Bihar poll’s fiscal reckoning: Weak tax revenue, flat capex constrain promises
Bihar poll’s fiscal reckoning: Weak tax revenue, flat capex constrain promises


Promises of unprecedented job creation and welfare schemes before this week’s Bihar polls are in direct contrast to the state’s fragile economy.
An analysis of Bihar’s budget data reveals that despite exhibiting robust GDP growth that matches the national average, the government’s capacity for sustained capital expenditure (capex) remains severely constrained by low tax revenues.
Bihar’s gross state domestic product (GSDP) growth rate was an estimated 9.2 percent in FY24, matching the all-India figure. This is in stark contrast to a decade ago when the state’s growth rate lagged the country figures. This growth, which is highly concentrated around the capital city of Patna, has not been sufficient to solve the core economic issues of unemployment and mass migration, which are key in the ongoing electoral context.

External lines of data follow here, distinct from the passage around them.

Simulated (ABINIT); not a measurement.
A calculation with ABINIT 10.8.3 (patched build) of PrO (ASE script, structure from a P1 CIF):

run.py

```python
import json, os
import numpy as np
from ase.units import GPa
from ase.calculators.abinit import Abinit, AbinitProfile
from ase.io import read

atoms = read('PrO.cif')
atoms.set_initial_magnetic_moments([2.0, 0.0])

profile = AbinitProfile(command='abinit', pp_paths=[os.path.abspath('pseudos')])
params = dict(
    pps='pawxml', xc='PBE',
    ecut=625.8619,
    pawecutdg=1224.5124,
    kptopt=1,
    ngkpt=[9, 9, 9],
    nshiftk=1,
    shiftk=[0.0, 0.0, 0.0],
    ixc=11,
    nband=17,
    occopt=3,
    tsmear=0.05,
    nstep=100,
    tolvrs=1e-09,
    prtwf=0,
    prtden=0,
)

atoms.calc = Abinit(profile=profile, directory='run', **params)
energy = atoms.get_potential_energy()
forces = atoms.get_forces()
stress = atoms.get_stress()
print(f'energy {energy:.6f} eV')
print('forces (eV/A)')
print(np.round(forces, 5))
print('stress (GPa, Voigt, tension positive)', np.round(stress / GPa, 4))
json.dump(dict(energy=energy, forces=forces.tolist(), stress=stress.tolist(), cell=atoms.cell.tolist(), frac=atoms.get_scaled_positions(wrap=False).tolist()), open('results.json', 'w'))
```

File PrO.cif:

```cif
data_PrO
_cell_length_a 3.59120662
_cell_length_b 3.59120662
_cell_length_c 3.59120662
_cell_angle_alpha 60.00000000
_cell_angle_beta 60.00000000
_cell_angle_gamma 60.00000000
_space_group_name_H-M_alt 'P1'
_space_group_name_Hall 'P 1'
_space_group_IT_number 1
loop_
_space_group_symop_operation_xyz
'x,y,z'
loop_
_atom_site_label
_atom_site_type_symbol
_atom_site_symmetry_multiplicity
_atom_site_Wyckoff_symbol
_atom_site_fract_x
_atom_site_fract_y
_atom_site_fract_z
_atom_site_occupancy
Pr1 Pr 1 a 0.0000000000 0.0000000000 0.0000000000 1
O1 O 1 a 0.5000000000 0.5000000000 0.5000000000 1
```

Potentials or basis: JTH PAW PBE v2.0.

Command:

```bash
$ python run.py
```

Even as Bihar has considerable headroom for development spending, its capex ratio (relative to total expenditure) remains stagnant. Though capex (in absolute figures) has increased by 51 percent from FY18 to Rs43,700 crore in the FY25 (revised estimates), its share in the total expenditure of the state remains largely flat. In fact, in the last four years the capex ratio has remained between 12 percent and 14 percent, marking a sharp decline from the 21 percent ratio recorded in FY18. In the meantime, the average capex spends for states across the country increased from 12 percent to 15 percent in FY25.

The state is also facing a persistent problem with generating adequate internal resources. Bihar’s own tax revenue (relative to revenue receipts) is alarmingly low and has failed to cross 30 percent in recent years. In FY25, it is projected at 22 percent, a sharp contrast to the average for all states which is budgeted at 50 percent.
Even when seen relative to the size of its economy, Bihar’s tax revenues will just be 5.4 percent of its GSDP in FY26 compared to a 6.8 percent average across all states. This massive gap underscores the state’s dependency on central transfers for funding nearly three-quarters of its budget.

This is even as Bihar has considerable scope for development spends since its committed expenditure remains lower than most states. This fixed cost, which covers salaries, pensions and interest payments, is estimated to increase to 41 percent in FY26 (budget estimates) of total revenue receipts from 34 percent in FY18. In contrast, states like Assam, Himachal Pradesh, Kerala, Punjab and Tamil Nadu are expected to spend more than 60 percent on committed expenses, significantly limiting their government’s policy flexibility to fund new, discretionary projects or massive social schemes.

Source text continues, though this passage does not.